Building Systems That Will Fail

This 1991 paper discusses the author's experience with building two early time-sharing systems, and his learnings on managing reliability of such large software projects.

To be honest, I paid less attention to the reliability parts of the paper than I should have. What really grabbed my attention was how the author's work seemed to have inspired many features common to operating systems today. For example:

Multi-tasking:

The supervisor program, which was always in main memory, would commutate among the user programs, running each in turn for a brief interval with the help of an interval timer

Swap files / virtual memory:

The key difficulty was that main memory was in short supply and not all the programs of the active users could remain in memory at once. Thus the supervisor program not only had to move programs to and from the disk storage unit, but it also had to act as an intermediary for all I/O initiated by user programs.

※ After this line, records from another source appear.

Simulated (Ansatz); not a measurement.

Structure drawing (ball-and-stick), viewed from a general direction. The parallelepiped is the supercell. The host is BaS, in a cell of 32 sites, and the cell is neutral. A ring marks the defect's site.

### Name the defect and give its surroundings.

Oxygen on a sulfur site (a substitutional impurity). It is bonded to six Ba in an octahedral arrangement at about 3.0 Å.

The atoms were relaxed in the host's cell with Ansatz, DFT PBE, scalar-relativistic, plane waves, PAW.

Isolating memory for each process:

As a further complication, the supervisor program had to prevent user programs from trampling over one another. To do this required special hardware modifications to the processor such that there were memory bound registers that could only be set by the supervisor

Also, this interesting anecdote about how these projects inspired Unix stood out to me:

The Unix system was a reaction to Multics. Even the name was a joke. Ken Thompson was part of the Bell Laboratories' Multics effort, and, frustrated with the attempts to bring a large system development under control, decided to start over. His strategy was clear-Start small and build up the ideas one by one as he saw how to implement them well. As we all know, Unix has evolved and become immensely successful as the system of choice for workstations.

Ken Thompson explicitly set out to build Unix simply and incrementally after his unpleasant experience on a complicated mega-project.